How The Japanese Highball Is A Structurally Correct Highball.
While many long drinks in tall glasses tend to be called highballs and are often thought of that way, a structurally correct highball is simply 1 part spirit, 2-2.5 parts carbonated beverage, and optional bitters or citrus peel. They do not contain juice or additional sweetener. I love this cocktail, and it’s usually what I often make for myself when I’m home. It goes down easy and gives me the pleasure of drinking a beer without the bloat. While the Japanese did not create the highball, they have maintained the classic highball better than American or British cultures. The highball has continued to stay a popular beverage there.

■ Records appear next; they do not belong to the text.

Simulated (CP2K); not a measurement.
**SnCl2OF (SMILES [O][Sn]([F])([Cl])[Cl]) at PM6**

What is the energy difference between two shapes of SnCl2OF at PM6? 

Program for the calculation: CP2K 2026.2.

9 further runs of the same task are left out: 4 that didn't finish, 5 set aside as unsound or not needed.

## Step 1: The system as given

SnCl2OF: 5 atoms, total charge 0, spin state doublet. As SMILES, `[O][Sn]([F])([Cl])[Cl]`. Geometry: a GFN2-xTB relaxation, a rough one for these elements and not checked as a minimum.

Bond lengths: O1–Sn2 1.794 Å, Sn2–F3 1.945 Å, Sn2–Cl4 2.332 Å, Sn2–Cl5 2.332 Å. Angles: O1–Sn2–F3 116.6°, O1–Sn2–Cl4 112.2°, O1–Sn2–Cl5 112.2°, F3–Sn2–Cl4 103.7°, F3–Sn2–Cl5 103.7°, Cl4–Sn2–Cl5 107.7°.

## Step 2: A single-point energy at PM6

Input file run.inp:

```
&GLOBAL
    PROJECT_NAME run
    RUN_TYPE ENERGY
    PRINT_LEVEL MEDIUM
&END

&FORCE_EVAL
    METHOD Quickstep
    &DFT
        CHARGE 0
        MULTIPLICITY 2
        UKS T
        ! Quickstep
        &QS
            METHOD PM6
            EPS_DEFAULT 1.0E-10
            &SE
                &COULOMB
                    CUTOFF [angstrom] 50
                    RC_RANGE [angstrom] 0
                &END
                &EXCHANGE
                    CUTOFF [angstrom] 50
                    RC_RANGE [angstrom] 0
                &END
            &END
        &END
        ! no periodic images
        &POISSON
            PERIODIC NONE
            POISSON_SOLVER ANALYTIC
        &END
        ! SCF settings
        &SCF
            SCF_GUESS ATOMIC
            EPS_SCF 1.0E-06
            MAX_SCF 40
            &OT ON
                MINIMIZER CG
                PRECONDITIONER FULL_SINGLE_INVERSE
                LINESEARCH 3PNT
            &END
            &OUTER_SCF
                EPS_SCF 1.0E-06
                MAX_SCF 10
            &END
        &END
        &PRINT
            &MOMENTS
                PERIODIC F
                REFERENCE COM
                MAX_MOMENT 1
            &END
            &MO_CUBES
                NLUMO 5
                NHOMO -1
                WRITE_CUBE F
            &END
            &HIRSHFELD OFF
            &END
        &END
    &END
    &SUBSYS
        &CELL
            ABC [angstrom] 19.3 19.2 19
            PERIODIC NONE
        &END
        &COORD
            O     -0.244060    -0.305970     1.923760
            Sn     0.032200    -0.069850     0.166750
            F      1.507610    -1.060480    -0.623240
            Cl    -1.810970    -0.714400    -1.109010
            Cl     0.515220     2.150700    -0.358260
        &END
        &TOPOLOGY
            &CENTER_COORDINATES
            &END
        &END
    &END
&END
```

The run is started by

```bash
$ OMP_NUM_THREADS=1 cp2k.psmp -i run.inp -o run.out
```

Keep This In Mind When Drinking A Japanese Highball.
Again even though it’s called a Japanese highball, it was not invented by the Japanese. It’s called that because it’s still a trendy cocktail with Japanese business people after work. Similar to how the Japanese jigger was originally American, it eventually fell out of fashion in the USA and remained popular in Japan. Sadly most Americans find this cocktail dull at first taste and need to be told its history or how it’s popular in Japan to say, “oh, ok. I see”. American and British cocktail culture is one more strong drink with juice-filled big flavors, and those are good, but this cocktail is all about subtlety done perfectly. This cocktail is all about the perfect technique.
The Most Important Part To Making A Japanese Highball.
Most cocktails live in a gradient from good to bad and fall somewhere between. How well-made or poorly made a cocktail will end up is based on ingredients and preparation. The most crucial part of creating a Japanese highball and the mizuwari is your technique. How well you prepare each ingredient before moving on to the next step will make or break this cocktail. No joke, this can only be 1 of 2 things, perfect or awful. Learning how to prepare this cocktail taught me more about mixing drinks than any other cocktail.
1). Start with a chilled glass. Stemware matters too. Use a highball, collins, or zombie glass (they are all pretty similar anyway). The drink needs a heavy broad base to hold extra coldness, and the straight sides make stirring easier. Pint glasses are delicate, but they taper to a smaller base which means less cold surface area to whiskey ratio. Next, add your ice, and since the glass is already chilled, there is no need to use the ice to chill it. If the glass is not chilled, stir the ice to cool the glass and dump the water that has melted off. Also, the ice is vital. This is the ice served with the drink, so it should be challenging, clear, and freezing ice. This is done to dilute the whiskey as little as possible before adding the soda water. It should be refreshing bubbly soda water lengthening the whiskey, and not warmed melted ice.
2). Next, add your whiskey and stir for maybe 10 seconds. This is to cool the whiskey down to near freezing so that once you add the soda water, the warmth of the whiskey does not force carbonation to leave the drink. You don’t want to over stir and add risk adding too much water to the whiskey, thus diluting it too much and making for a flat cocktail. Ice is typically around 0°F (-18°C), and whiskey freezes at -17°F (-27°C). So if you keep stirring, it will keep getting colder and colder until it becomes the same temperature as the ice, 0°F, but it doesn’t need to get that cold. The drink is getting far colder than it needs to be and gaining extra flat melted ice. It just needs to match the temperature of the soda water. Soda water will be refrigerated, making it around 34°F (1°C). Then again, you don’t know when you have hit 34°F, so just stir for 10 seconds. That will get you in the right ballpark.
3). Next, add the soda water. The ratio is 1 part whiskey to 2 – 2.5 parts soda. You’ll want to vary this based on how strongly flavored the whiskey is. You aim to balance and open up the flavors, so a more intensely flavored whiskey may want 5oz soda water to 2oz whiskey, and a more subtle whiskey would work better with 4oz soda water to 2oz whiskey. Know the whiskey and add what you think will make it taste better. Also, how you pour is essential too. Don’t be violent and pour it in. Pour gently and down the side of the glass to maintain as much carbonation as possible. The warmer and more aggressive the pour, the more bubbles will leave.
4). Finally, give it just two last stirs. Although don’t just turn the spoon in a circle; bring it to the bottom and pull the whiskey up into the soda water. Do this just two times to evenly mix the drink while losing as little carbonation as possible. A lot of work for a simple two-ingredient drink, right?